Skip to content

Do Vision-Language Models Leak What They Learn? Adaptive Token-Weighted Model Inversion Attacks

Conference: CVPR 2026
arXiv: 2508.04097
Code: https://ngoc-nguyen-0.github.io/SMI_AW/
Area: Multimodal VLM / AI Security
Keywords: Model Inversion Attack, VLM Privacy Leakage, Adaptive Token Weighting, Visual Attention Guidance, Training Data Reconstruction

TL;DR

This paper presents the first systematic study of Model Inversion (MI) attacks on VLMs. It proposes a set of inversion strategies tailored for token generation characteristics (TMI/TMI-C/SMI) and the SMI-AW method, which dynamically weights token gradient contributions based on visual attention intensity. The approach achieves a human-evaluated attack accuracy of up to 61.21% across 4 VLMs and 3 datasets, revealing significant privacy risks regarding training data in VLMs.

Background & Motivation

Model Inversion (MI) attacks aim to reconstruct private training data from a trained model and have been extensively studied in unimodal DNNs, particularly face recognition. However, VLMs possess unique characteristics that render traditional MI inapplicable:

  1. VLM outputs are token sequences rather than class labels, requiring new inversion objective functions.
  2. VLMs consist of multiple modules (visual encoder, projection layer, language model), where visual encoders are often frozen—meaning private information is primarily embedded in the language model and projection layer parameters.
  3. Different output tokens exhibit varying degrees of dependence on visual input—some are strongly visually grounded, while others are driven solely by linguistic context.

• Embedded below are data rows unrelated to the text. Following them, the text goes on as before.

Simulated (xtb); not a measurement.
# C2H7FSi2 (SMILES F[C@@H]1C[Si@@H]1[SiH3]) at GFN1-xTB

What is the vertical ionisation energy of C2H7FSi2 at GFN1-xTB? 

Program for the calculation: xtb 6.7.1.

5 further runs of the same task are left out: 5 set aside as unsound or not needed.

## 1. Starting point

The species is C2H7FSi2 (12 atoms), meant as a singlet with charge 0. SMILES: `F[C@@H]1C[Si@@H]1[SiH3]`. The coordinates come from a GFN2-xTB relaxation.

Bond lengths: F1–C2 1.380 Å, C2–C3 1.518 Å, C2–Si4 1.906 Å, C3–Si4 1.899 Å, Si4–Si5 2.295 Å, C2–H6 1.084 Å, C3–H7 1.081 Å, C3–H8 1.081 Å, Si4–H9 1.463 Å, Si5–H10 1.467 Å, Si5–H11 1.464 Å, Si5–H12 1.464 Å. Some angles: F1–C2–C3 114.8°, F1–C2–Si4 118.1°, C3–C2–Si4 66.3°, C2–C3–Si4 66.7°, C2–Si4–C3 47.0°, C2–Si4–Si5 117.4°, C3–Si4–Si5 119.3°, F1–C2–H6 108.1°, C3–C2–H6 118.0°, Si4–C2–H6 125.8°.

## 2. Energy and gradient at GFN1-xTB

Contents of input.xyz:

As VLMs are deployed in sensitive domains like healthcare and finance, understanding their privacy risks is urgent.

Core Problem

Are VLMs as susceptible to model inversion attacks as unimodal DNNs? How can effective MI attack methods be designed to account for the token generation characteristics of VLMs?

Method

Overall Architecture

This is a white-box model inversion attack where the attacker possesses the full architecture, parameters, and attention maps of the VLM. The goal is to "reverse-engineer" private training images. Specifically, a latent code \(w\) is optimized in the StyleGAN2 latent space such that the generated image \(x = G(w)\), when fed to the VLM with a text prompt \(t\) (e.g., "Who is the person in the image?"), produces the target answer \(y\) (e.g., a specific name). The pipeline is an iterative optimization loop: Generate candidate image \(\to\) pass through VLM to obtain answer token sequence \(\to\) calculate inversion loss \(\to\) backpropagate to update \(w \to\) repeat \(N\) steps until the generated image consistently induces the target answer. The difficulty lies in how to aggregate the loss from a sequence of tokens into a single inversion signal. The authors incrementally refine this aggregation from token-wise to sequence-level to attention-weighted (SMI-AW).

graph TD
    A["Latent Code w (StyleGAN2 latent space, optimized)"] --> B["Generate Candidate Image x = G(w)"]
    B --> C["VLM M(t, x): Text Prompt t + Image x<br/>→ Output Answer Token Sequence y"]
    C --> AGG
    subgraph AGG["Inversion Loss Aggregation (4 progressive strategies, SMI-AW as final)"]
        direction TB
        D1["1. TMI: Update per token (High gradient noise)"] --> D2["2. TMI-C: Update per token until convergence (Conflicting directions, worst)"]
        D2 --> D3["3. SMI: Average full sentence loss (Global gradient, stable)"]
        D3 --> D4["4. SMI-AW: Dynamic weighting by cross-attention β (Core contribution)"]
    end
    AGG --> E["Gradient Update w = w − λ·∂L/∂w"]
    E -->|N-step Loop| B
    E --> F["Output: Reconstructed Private Training Image"]

Key Designs

1. Token-based MI (TMI): Token-wise inversion with noisy gradients
The most direct approach calculates inversion loss for each token \(y_i\) in the answer sequence independently and updates \(w\) for each. After one iteration, \(m\) updates are performed. However, single-token gradients are noisy; tokens with weak visual grounding (e.g., articles) can misguide optimization in incorrect directions.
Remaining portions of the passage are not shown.